An educationist with the University of Education, Winneba, Samuel Ziga has described the Ghana Education Service’s handling of the controversial Rastafarian saga double-standards.
According to him, the dreadlocks would not affect the teaching and learning of the students adding that one cannot be forced to change one’s faith.
He is of the opinion that counselling rather than outright rejection may have helped the students understand the nuances of the rules and regulations better.
Speaking to Regina Borley Bortey on the Starr Midday News, Mr Ziga said “I’ve heard that they said they should admit these students, and later I’ve heard that they said they shouldn’t admit them. Now what kind of double-standards is this?
“What crimes have these children committed if because of the dreadlocks what impact will the dreadlocks have on the teaching and learning of these young ones.”
He further explained: “Now, you cannot force somebody to change his faith if that person is a Christian he’s a Christian. Are we going to use religion as a basis to admit people or not to admit people? The majority of Ghanaians think that if you’re Rastafarian you are indisciplined, you are bad. It is not true. If you look at their doctrine, they are even more honest than some of us who pretend as if we are holier than thou.”

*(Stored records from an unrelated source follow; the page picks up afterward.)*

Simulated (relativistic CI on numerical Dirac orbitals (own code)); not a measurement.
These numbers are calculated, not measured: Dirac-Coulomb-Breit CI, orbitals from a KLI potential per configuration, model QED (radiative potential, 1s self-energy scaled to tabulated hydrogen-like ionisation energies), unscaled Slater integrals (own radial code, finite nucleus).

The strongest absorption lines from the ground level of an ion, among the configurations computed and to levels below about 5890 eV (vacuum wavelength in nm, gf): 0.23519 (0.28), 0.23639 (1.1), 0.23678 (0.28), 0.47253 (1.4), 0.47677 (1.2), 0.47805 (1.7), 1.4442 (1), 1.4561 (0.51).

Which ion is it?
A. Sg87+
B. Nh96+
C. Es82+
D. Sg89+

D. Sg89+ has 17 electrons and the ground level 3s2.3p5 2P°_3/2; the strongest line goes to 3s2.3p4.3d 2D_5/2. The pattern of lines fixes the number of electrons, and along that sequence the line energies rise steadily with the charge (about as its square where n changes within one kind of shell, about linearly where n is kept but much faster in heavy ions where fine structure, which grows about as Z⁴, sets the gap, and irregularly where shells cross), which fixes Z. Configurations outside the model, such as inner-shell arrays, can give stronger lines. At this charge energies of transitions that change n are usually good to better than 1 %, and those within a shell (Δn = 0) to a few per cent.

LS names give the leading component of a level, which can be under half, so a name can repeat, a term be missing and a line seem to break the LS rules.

“We are in this country, armed robbers dress like managing directors and they rob, so is it appearance that is making the school not to admit them? And remember education is a right and not a privilege. And you are there as a headmistress and you say because someone has made dreadlocks and you say you’ll not admit him. And GES having double standards on this thing, I’m shocked.”
Mr Ziga further stated “what if someone also uses a blade to cut his hair down [sakora] what effect will that also have on the children. These things are popped up because there is no policy on counselling in our schools. Headmistresses are appointed, they don’t have any counselling background so they think they can only use force and brut to work. We are in the 21st century, these students need counselling. And when they are counselled, and they realize that a lot of our friends are not into this, they will willingly go and cut down their hair. You don’t force someone to go and change his faith.”